Biz leaders say it will also reduce cost of doing business
KATHMANDU, April 23: Transport syndicate is not only increasing travel prices and affecting quality of public transportation. This unholy nexus of transporters is also affecting prices of daily consumables like food materials and vegetables as well as fuel and apparel.
This is because truckers' syndicate fixes the cost of transportation service, killing competition among truckers which could have brought transport fare down. This high transport fare increases cost of daily consumables which is ultimately passed on to end consumers. Not only that, syndicate is also increasing cost of doing business for industries and business enterprises.

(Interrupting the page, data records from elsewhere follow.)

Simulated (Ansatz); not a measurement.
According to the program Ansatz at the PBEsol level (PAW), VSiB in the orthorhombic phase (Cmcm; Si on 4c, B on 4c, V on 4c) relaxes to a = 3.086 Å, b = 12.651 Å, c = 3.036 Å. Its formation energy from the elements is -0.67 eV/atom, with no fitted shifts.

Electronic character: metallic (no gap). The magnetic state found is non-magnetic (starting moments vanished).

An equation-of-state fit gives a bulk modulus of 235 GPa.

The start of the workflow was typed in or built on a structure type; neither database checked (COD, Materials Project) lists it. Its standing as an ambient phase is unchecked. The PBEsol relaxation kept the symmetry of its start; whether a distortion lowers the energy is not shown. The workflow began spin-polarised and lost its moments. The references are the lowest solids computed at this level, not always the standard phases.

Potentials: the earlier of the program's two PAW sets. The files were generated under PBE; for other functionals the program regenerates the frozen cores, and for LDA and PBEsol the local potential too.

“We are paying transport fare of up to Rs 50,000 per truck during peak season of construction, while the fare is only around Rs 20,000 in the lean season,” Shree Krishna Rijal, president of Nepal Construction Material Dealers Association, said. “This is not because of demand-supply situation. It is because the fare is fixed by syndicate of truckers.”
The syndicate collects transport demand from us as well as industrialists and importers, and allot trucks for transport, Rijal said, adding that fares are also fixed by the syndicate.
Syndicates have made all trucks to joint their fold so that they can enjoy monopoly in the market.
President of Nepal Chamber of Commerce (NCC), Rajesh Kaji Shrestha, said that there is no competition in transportation service in Nepal. Welcoming the government's move of ending all types of syndicate of transporters, he said that open competition will help bring down transportation fare and ultimately price of everyday consumable goods.
The government last week announced that it would not renew registration of transporters' committee, urging them to register themselves under Company Registration Act.
Hari Bhakta Sharma, president of Confederation of Nepalese Industries (CNI), said that transportation syndicate is one of the factors behind higher cost of doing business in Nepal.
The cost of doing business in Nepal is one of the highest in the South Asia, and Nepali products are not competitive compared to products of China and India.
“Syndicates in transportation sector have worsened service quality. You have to pay higher price and the services are also not prompt,” Sharma said, welcoming the government move to eradicate syndicate in transportation sector.
“End of syndicate in transport sector can enhance efficiency of our economy. I see GDP increasing by at least one percent if all efforts are put to curb syndicates of transporters across the country.”
Price of vegetables differs greatly from farms in Kavre and Dhading, for example, to local markets in Kathmandu Valley. Traders say one of the reasons is higher transport cost imposed by the syndicate of transporters.
When reconstruction works took momentum in January, truckers had increased transport cost unilaterally, forcing manufacturers of construction materials like cement and steel to jack up prices of their products.